2
votes

I've successfully installed Solr 1.4.1, but I can't get Tika 0.4 (which is included in contrib/extraction) to work correctly. I'm getting a 404 error when attempting to hit http://localhost:8080/solr/ss/update/extract ("ss" is my core).

I've moved all of the contrib/extraction jars into the WEB-INF directory of Solr after it has been deployed, as well as the "solr-cell" jar that resides in the "dist" directory.

The method I used above worked for Solr 3.3, but PDF parsing is broken in Tika 0.8, so I decided to revert back to Solr 1.4.1 and Tika 0.4.
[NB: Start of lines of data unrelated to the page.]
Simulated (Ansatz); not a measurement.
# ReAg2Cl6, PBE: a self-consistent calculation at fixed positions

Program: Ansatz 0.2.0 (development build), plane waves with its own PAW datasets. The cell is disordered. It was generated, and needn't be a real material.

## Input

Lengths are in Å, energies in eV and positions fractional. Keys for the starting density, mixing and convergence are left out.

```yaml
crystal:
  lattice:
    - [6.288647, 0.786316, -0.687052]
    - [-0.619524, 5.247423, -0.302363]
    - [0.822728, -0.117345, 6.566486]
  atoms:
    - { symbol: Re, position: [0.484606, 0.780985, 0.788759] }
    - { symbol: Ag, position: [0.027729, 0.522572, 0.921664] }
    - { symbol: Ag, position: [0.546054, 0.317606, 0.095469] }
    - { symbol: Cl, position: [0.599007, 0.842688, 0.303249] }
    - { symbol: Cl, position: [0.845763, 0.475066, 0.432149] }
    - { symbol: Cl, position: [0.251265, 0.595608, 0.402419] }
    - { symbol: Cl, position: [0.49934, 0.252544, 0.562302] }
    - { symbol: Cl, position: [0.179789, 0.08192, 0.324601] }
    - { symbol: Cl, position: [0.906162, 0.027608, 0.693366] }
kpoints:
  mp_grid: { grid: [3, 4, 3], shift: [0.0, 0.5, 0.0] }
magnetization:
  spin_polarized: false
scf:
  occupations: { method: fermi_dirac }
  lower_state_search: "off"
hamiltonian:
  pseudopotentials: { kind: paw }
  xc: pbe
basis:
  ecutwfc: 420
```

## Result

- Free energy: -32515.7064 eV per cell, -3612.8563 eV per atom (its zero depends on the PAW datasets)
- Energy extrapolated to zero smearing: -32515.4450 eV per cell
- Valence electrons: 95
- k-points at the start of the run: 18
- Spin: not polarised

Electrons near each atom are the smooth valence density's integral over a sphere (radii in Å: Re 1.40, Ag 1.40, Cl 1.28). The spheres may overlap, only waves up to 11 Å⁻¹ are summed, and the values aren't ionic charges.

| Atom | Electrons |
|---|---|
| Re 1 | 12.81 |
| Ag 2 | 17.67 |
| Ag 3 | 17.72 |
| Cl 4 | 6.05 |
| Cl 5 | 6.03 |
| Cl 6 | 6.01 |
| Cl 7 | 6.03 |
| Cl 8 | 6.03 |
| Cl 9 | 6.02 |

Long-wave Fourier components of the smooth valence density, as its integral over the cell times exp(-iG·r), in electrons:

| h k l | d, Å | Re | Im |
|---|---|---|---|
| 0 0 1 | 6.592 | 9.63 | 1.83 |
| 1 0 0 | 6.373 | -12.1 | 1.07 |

I'm using Tomcat 7.0, if that helps.

2

2 Answers

2
votes

I resolved the issue.

I had copied the multicore directories ("core0" and "core1" in example/multicore) and they were using VERY STRIPPED DOWN versions of solrconfig.xml. I referred to the default example (located in example/solr) and grabbed the "requestHandler" section for "update/extract" and placed it in the stripped down version of my solrconfig.xml and restarted the Solr web app within Tomcat and now file parsing works perfectly.

I hope this helps someone else.

2
votes

I've been using django_haystack with Solr 5.3.1, and when customizing schema.xml and experienced the same problem, I would like to add to Travis' answer.

The lines you need to add in solrconfig.xml are the following:

Under lucene version definition

<luceneMatchVersion>5.3.1</luceneMatchVersion>

Add these library imports (I have taken them from example files):

<lib dir="${solr.install.dir:../../../..}/contrib/extraction/lib" regex=".*\.jar" />
<lib dir="${solr.install.dir:../../../..}/contrib/dataimporthandler/lib/" regex=".*\.jar" />
<lib dir="${solr.install.dir:../../../..}/dist/" regex="solr-dataimporthandler-.*\.jar" />

<lib dir="${solr.install.dir:../../../..}/contrib/extraction/lib" regex=".*\.jar" />
<lib dir="${solr.install.dir:../../../..}/dist/" regex="solr-cell-\d.*\.jar" />

<lib dir="${solr.install.dir:../../../..}/contrib/clustering/lib/" regex=".*\.jar" />
<lib dir="${solr.install.dir:../../../..}/dist/" regex="solr-clustering-\d.*\.jar" />

<lib dir="${solr.install.dir:../../../..}/contrib/langid/lib/" regex=".*\.jar" />
<lib dir="${solr.install.dir:../../../..}/dist/" regex="solr-langid-\d.*\.jar" />

<lib dir="${solr.install.dir:../../../..}/contrib/velocity/lib" regex=".*\.jar" />
<lib dir="${solr.install.dir:../../../..}/dist/" regex="solr-velocity-\d.*\.jar" />

Then add requestHandler for /update/extract near any already defined requestHandler

<requestHandler name="/update/extract"
  startup="lazy"
  class="solr.extraction.ExtractingRequestHandler" >
  <lst name="defaults">
    <str name="lowernames">true</str>
    <str name="uprefix">ignored_</str>

    <!-- capture link hrefs but ignore div attributes -->
    <str name="captureAttr">true</str>
    <str name="fmap.a">links</str>
    <str name="fmap.div">ignored_</str>
  </lst>
</requestHandler>

I hope that helps.